When I was 15, I studied German GCSE. I despised it. No offence to any German’s reading this, but I always thought it was such an ugly language, and so difficult to pronounce. My teacher gave me very little attention because she knew I had no intention of continuing with it past that year, so I found myself making small paper houses and flowers out of practise exams at the back of the room. A term before our final tests, we were assigned pen pals. ‘Conversing with a native speaker will help with the fluency of your writing’ Said Frau Elders. Some of my friends were seemingly quite delighted by this. However, this was not my idea of fun. I had five close friends at school that barely understood me as it was, I didn’t want another one who I would struggle to communicate with.
As a 15 year old with a face full of braces and eyes that protruded a little bit too far out of my face I was awkward and obtuse, with no intention to embarrass myself with feedback letters revealing that my German grammar was appalling.  We had a week period to compose our letters and send them off. I avoided the task until the night before the deadline. I decided to start writing, her name was Anna, which is my middle name. Great! This can be the topic of conversation for the whole letter…
‘Hallo Anna, mein zweiter Vorname ist Anna, auch’. ‘Ich denke, das ist gut.’
(Hello Anna, my middle name is Anna too, I think this is good.’) Additionally I copied a few text book phrases and was done with it.

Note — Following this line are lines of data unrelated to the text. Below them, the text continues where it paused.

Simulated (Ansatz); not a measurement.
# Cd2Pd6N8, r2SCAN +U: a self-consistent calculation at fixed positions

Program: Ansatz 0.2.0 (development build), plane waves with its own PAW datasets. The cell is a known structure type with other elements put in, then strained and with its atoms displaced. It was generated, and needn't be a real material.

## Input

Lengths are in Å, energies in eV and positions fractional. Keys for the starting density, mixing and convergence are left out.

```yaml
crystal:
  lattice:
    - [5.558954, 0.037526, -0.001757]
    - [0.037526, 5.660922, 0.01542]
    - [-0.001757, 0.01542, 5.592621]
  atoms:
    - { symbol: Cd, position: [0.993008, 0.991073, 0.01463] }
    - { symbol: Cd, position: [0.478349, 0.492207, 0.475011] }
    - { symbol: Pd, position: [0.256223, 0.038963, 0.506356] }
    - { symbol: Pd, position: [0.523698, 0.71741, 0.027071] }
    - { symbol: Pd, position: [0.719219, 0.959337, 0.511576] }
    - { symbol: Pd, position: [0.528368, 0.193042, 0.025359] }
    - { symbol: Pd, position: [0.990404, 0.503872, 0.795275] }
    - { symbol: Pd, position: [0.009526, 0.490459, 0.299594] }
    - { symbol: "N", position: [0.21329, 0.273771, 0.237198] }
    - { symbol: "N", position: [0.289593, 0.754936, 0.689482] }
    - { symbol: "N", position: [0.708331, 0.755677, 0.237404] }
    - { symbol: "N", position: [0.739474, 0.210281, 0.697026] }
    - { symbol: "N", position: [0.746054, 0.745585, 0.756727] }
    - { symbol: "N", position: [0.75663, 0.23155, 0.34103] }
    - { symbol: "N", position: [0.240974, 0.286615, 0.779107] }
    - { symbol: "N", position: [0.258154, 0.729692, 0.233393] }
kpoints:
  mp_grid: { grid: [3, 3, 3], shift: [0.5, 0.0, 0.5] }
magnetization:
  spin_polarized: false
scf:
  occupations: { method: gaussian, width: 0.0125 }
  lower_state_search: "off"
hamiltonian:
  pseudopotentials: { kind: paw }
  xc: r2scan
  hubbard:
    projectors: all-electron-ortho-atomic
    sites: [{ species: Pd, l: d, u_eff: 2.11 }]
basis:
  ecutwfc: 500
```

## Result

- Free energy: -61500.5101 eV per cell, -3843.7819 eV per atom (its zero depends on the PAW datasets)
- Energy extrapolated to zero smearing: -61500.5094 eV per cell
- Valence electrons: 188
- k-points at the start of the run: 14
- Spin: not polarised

A truly pathetic attempt, but as far as I was concerned this letter disclosed enough information about me. I drew a picture of myself with bright yellow hair in a small green kilt, which was my uniform, not an outfit of my choice.
The letter I received back was an embarrassing reminder the German’s incredible efficiency and skill when it comes to learning a foreign language. A three page letter in a fluid inky script revealed more than I knew about the majority of my cousins. Clearly their six hour English lessons have got nothing on our 45 minutes a week.
Marc asked us to get in contact with old friends this holiday. Not that I ever counted Anna as a friend, but a part of me always felt a strong pang of guilt at my lack of effort towards our correspondence.  If there was ever a time to write, I guess this was it. 5 years later…
Weirdly, I have her on Facebook. I wrote out a very small and timid post, telling her that I was planning on visiting Hamburg in the summer with my family, to visit some friends. I made no attempt to write it in german, mostly for fear that she would laugh at me, or worse, post it to her twitter or something. I asked her where would be good for me to visit. I wished her a very happy new year and hoped she is getting on well at university. Despite my fear of rejection I still clicked send, I’m looking forward to seeing what she replies.